On March 13, 2019, at the losing Petitioner/Appellant’s request, the California Supreme Court ordered depublication of the Sixth District’s partially published opinion in Alliance of Concerned Citizens Organized for Responsible Development v. City of San Juan Bautista (2018) 29 Cal.App.5th 424 (No. S253725); my December 3, 2018 post on the case can be found here. Review of the decision was not sought or granted, so its result stands unaffected by the high court’s action. The main takeaway from this decision was that the nature of a final judgment is determined by its substance and effect in resolving the claims raised in the action on their merits, rather than by any label the court attaches to it. The grant of depublication means only that, subject to very limited exceptions, the opinion “must not be cited or relied on by a court or a party in any other action.” (Cal. Rules of Ct., Rule 8.1115(a).)
It is, of course, impossible to determine the reasons why the Supreme Court depublishes any decision, since depublication orders do not state reasons. Failure to meet the standards for publication is the obvious suspect here. Court of Appeal opinions are supposed to meet certain articulated standards to be published, such as where (paraphrasing the Rules of Court) they: (1) establish a new rule of law; (2) apply an existing rule to significantly different facts than other published opinions; (3) modify or explain or criticize with reason an existing rule; (4) put a new gloss on or criticize a constitutional, statutory or ordinance provision or court rule; (5) address or create a conflict in the law; (6) involve an issue of continuing public interest; (7) make a significant contribution to the legal literature by scholarly exegesis; (8) invoke a previously overlooked or not recently applied legal rule or principle; or (9) are accompanied by a dissent or concurrence that together with the majority opinion significantly contribute to the development of the law. (See Rule 8.1105(c).)

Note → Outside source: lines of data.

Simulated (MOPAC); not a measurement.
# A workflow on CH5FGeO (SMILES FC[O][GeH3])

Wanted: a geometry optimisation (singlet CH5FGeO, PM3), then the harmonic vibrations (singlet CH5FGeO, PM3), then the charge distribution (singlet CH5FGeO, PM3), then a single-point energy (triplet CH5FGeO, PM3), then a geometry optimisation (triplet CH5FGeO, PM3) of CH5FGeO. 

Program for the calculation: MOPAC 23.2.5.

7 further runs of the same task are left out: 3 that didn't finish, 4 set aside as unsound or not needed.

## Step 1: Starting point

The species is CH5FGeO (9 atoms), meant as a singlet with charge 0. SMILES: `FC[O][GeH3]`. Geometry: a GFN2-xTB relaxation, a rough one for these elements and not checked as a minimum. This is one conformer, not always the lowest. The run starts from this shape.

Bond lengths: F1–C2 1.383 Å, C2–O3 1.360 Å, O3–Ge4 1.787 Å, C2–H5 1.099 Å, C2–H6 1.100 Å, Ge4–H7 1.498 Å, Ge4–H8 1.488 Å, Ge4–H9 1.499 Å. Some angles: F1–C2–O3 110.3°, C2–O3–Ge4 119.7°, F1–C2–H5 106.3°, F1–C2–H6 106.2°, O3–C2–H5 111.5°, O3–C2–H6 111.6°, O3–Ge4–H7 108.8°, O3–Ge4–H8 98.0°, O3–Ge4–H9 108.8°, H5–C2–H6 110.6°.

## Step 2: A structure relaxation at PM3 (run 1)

The Supreme Court may simply have believed the opinion in this case failed to meet any of the standards that would render it publication-worthy. As my prior post on the case pointed out, the opinion applied “settled law” and “well-settled legal principles” to the facts before it, so despite its extensive analysis of those rules and principles along with citations to the many cases stating them, it didn’t really break any new legal ground. In any event, what can be said with certainty is that: “A Supreme Court order to depublish is not an expression of the court’s opinion of the correctness of the result of the decision or of any law stated in the opinion.” (Rule 8.1125(d).)